On an infinite smooth table, there’s a big round fixed cylinder and a little ball whose volume can be ignored.

Currently the ball stands still at point $A$, then we’ll give it an initial speed and a direction. If the ball hits the cylinder, it will bounce back with no energy losses.

We’re just curious about whether the ball will pass point $B$ after some time.

Input

First line contains an integer $T$, which indicates the number of test cases.

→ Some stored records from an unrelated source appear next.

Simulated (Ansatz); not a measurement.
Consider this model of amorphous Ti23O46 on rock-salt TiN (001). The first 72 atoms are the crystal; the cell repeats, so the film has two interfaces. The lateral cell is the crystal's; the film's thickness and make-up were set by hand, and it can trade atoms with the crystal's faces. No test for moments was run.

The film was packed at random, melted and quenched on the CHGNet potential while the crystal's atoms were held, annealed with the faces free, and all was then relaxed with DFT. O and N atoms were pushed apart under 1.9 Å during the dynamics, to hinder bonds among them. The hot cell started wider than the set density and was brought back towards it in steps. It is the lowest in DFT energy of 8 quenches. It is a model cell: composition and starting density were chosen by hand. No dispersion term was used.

Every test case contains three lines.

The first line contains three integers $O_x$, $O_y$ and $r$, indicating the center of cylinder is $(O_x, O_y)$ and its radius is $r$.

The second line contains four integers $A_x$, $A_y$, $V_x$ and $V_y$, indicating the coordinate of $A$ is $(A_x, A_y)$ and the initial direction vector is $(V_x, V_y)$.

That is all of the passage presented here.